Datasets¶
Dataset
class is a base class for commonly-used
datasets. We recommend creating an object class for your dataset that
handles the loading and preprocessing of the data. Datasets should
implement gen_iterators()
, which returns a dictionary data
iterator used for training and evaluation (see Loading
data).
Neon provides dataset objects for handling many stock datasets.
MNIST¶
MNIST, is a dataset of handwritten digits, consisting of 60,000 training samples and 10,000 test samples. Each image is 28x28 greyscale pixels.
MNIST can be fetched in the following manner:
from neon.data import MNIST
mnist = MNIST(path='path/to/save/downloadeddata/')
train_set = mnist.train_iter
valid_set = mnist.valid_iter
The path
argument desigates the directory to store
the downloaded dataset. If the dataset already exists in that directory,
download will be skipped. The default data path will be used if path
is not provided.
CIFAR10¶
CIFAR10, is a dataset consisting of 50,000 training samples and 10,000 test samples. There are 10 categories and each sample is a 32x32 RGB color image.

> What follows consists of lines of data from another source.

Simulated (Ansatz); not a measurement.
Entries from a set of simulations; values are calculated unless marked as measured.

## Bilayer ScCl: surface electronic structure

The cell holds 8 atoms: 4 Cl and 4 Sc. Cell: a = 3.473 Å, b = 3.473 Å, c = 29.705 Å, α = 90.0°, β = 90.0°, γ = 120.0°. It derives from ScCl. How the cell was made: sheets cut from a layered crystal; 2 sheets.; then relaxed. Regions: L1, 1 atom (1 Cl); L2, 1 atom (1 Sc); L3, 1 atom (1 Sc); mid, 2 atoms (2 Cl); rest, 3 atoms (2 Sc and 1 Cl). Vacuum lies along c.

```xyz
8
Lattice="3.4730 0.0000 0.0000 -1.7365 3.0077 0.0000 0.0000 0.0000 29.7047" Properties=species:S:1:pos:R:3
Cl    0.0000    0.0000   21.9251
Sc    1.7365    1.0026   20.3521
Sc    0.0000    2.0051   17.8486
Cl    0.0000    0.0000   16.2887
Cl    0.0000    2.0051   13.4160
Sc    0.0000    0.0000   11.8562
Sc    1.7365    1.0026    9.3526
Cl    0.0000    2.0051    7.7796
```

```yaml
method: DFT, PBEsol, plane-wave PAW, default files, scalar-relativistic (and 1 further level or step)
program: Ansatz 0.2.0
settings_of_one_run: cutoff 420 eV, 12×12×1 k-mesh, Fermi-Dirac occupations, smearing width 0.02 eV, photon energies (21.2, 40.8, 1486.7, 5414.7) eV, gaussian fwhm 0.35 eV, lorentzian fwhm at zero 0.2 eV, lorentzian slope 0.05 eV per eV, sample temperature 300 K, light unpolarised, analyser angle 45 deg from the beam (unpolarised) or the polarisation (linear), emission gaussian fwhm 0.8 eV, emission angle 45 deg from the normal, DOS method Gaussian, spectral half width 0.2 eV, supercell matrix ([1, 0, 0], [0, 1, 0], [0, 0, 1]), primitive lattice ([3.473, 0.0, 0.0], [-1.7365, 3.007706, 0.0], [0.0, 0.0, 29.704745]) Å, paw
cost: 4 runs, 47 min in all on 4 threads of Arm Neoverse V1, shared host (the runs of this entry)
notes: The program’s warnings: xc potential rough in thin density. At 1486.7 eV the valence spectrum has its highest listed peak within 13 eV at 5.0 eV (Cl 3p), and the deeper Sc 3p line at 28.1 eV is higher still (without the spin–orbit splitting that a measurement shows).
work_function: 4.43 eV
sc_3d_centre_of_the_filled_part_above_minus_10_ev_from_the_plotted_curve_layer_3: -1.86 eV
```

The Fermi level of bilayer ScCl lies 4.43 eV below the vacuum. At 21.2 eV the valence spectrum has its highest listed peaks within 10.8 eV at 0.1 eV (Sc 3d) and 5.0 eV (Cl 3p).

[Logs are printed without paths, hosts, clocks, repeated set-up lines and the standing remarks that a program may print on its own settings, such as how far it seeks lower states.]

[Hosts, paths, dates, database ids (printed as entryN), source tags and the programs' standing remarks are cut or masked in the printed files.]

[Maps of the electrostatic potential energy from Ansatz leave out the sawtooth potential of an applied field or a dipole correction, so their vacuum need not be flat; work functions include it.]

CIFAR10 can be fetched in the following manner:
from neon.data import CIFAR10
cifar10 = CIFAR10()
train = cifar10.train_iter
test = cifar10.valid_iter
Text¶
For existing datasets (e.g. Penn Treebank, Hutter Prize, and
Shakespeare), we have object classes for loading, and sometimes
pre-processing, the data. The online source are stored in the
__init__
method. Some datasets (such as Penn Treebank) also accept a
tokenizer (string) to parse the file. The tokenizer is a string which
matches the name of one of the tokenizers functions that are included in
the class definition. For example, the method newline_tokenizer
in
the PTB
class replaces all newline characters (i.e. \n
) with
the string <eos>
and splits the string. These datasets use gen_iterators()
to return a iterator (Text
)
from neon.data import PTB
# download Penn Treebank and parse at the word level
ptb = PTB(time_steps, tokenizer="newline_tokenizer")
train_set = ptb.train_iter
ImageNet¶
The raw images need to be downloaded from ILSVRC as a tar file. Because
the data is too large to fit in memory, the data must be loaded from disk to host,
and then from host to device (if using a non-cpu backend), while being augmented
appropriately. For this type of data, we use the aeon dataloader which is
described in Loading data. Example of how to use aeon
with ImageNet in particular are shown in examples/imagenet
, with the data
preparation procedure (extracting from tar, resizing the images, generating manifest
files listing images and labels) encapsulated in the script examples/imagenet/data.py
.
QA and bAbI¶
A bAbI
dataset object can be created by specifying which task and which
subset (20 tasks and 4 subsets in bAbI) to retrieve. The object will use
built-in metadata to get bAbI data from online sources, save and unzip
the files for that task locally, and then vectorize the
story-question-answer data. The training and test files are both needed
to build a vocabulary set.
A general question and answering container can take the story-question-answer data from a bAbI data object and create a data iterator for training.
from neon.data import BABI
from neon.data import QA
# get the bAbI data
babi = BABI(path='.', task='qa15_basic-deduction', subset='en')
# create a QA iterator
train_set = QA(*babi.train)
valid_set = QA(*babi.test)
Low level dataset operations¶
Some applications require access to the underlying data to generate more
complex data iterators. This can be done by using the load_data
method of the DataSet class and its subclasses. The method returns
the data arrays which are used to generate the data iterators. For
example, the code below shows how to generate a data iterator to
train an autoencoder on the MNIST dataset:
from neon.data import MNIST
from neon.data import ArrayIterator
mnist = MNIST()
# get the raw data arrays, both train set and validation set
(X_train, y_train), (X_test, y_test), nclass = mnist.load_data()
# generate and ArrayIterator with no target data
# this will return the image itself as the target
train = ArrayIterator(X_train, lshape=(1, 28, 28))